OPINION:
In the final presidential debate, President Obama told us what he did after the Sept. 11, 2012, terrorist murders in Benghazi of Ambassador J. Christopher Stevens and three other Americans. He also told us what he did to take the United States into Libya before the attack. But he didn’t tell us how and why this terrorist attack occurred or why his administration strenuously avoided calling it that for two weeks. Nor did Mitt Romney pursue him on the subject. So while Libya was mentioned 12 times, we got no closer to the heart of the matter.
Yet, even in a campaign dominated by economic issues, the Benghazi question will not go away, nor should it, because lying behind it is one of the great defects in Mr. Obama’s Middle East policy.
The president and his officials had claimed that the assault was a spontaneous one by Muslim demonstrators offended by an anti-Muhammad video. They were reluctant to admit that it was a premeditated terrorist attack by Islamist terrorists at war with the United States, against whom energetic security measures were warranted but lacking.
For all the dissimilarities, this is reminiscent of the response of the Spanish government of Jose Maria Aznar to the Madrid terrorist bombings that killed 191 people just three days before Spain’s March 2004 general elections. Both governments feared the conclusions that would be drawn if they stated the unvarnished truth.

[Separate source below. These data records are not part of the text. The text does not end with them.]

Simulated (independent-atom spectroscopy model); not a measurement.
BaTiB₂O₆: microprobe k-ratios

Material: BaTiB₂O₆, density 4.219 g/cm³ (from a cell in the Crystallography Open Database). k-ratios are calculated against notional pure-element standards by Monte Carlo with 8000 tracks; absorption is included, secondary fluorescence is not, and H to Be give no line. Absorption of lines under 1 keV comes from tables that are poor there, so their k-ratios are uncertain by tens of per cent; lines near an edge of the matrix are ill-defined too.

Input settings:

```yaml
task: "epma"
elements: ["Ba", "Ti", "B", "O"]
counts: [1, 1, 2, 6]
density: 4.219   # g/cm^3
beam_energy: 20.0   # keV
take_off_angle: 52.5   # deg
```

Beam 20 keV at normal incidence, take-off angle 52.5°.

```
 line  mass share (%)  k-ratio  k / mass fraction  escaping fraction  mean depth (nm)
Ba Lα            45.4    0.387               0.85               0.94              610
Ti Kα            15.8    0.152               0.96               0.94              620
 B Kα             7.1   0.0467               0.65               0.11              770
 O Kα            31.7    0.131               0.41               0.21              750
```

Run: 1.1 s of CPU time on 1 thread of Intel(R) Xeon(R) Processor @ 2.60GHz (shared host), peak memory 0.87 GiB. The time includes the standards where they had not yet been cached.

The Aznar government sought to fix responsibility for the Madrid attacks on ETA, the Basque terrorist organization, rather than on Islamists, who were widely and instantly suspected of being — and in fact turned out to have been — the perpetrators. The Aznar government had taken Spain into Iraq alongside the United States to depose Saddam Hussein. Although this policy was far from popular at home, the administration still had been expected to win re-election. That changed with the implication that the government had sought to obscure the fact that the Madrid bombing was a consequence of Spain’s Iraq involvement. Sensing bad faith, the Spanish public threw out the Aznar government in favor of the opposition, led by Jose Zapatero.
Similarly, the Obama administration has acted on the basis that Islamists are a potentially beneficent force in world affairs and that wisdom dictates coming to terms with those among them who are not engaged in active hostilities against the United States. That’s why Mr. Obama backed the Muslim Brotherhood’s rise to power in Egypt and Tunisia.
Where the two examples diverge is over whether the policies these two administrations were seeking to insulate from criticism were defensible. In Mr. Aznar’s case, they were. In Mr. Obama’s, they are not.
Spain did not become a target of Muslim armed rage in 2003 when Mr. Aznar committed forces to the Iraq war, nor did it cease to be a target in 2004, when Mr. Zapatero withdrew them. An unsuccessful 2008 Islamist suicide attack in Barcelona demonstrated that.
Rather, Spain has been a target of Muslim grievance since 1492, when the forces of King Ferdinand and Queen Isabella defeated the Moors and restored Spain’s Andalusia to Christian rule. Still, the Spanish government panicked and failed to present the attack in its historical perspective. For this failure, it paid the price of electoral defeat.
Similarly, Muslim armed rage against the United States does not have a recent origin. As early as 1786, Thomas Jefferson and John Adams discovered that America needed do nothing to incite war from jihadists. The occasion was their meeting in London with Tripoli’s ambassador to Britain, Sidi Haji Abdul Rahman Adja, to inquire why American merchant ships were being attacked and their crews sold into slavery by Barbary pirates.
Jefferson recorded Adja’s reply: “It was founded on the Laws of their Prophet, that it was written in their Koran, that all nations who should not have acknowledged their authority were sinners, that it was their right and duty to make war upon them wherever they could be found, and to make slaves of all they could take as Prisoners, and that every Mussulman who should be slain in Battle was sure to go to Paradise.”
The Aznar policy to depose dictators clattering with weapons of mass destruction and coddling jihadists was defensible. The Obama policy to assist the most retrograde forces in the Muslim world to obtain power and influence is not. Benghazi is one of its results. This could not be avowed, however, so an obscure video was proffered as the rationale for the attack. Whether Mr. Obama may yet pay a price for this remains uncertain, but the threat remains, as does the policy that magnified it.
Daniel Mandel is a fellow in history at Melbourne University.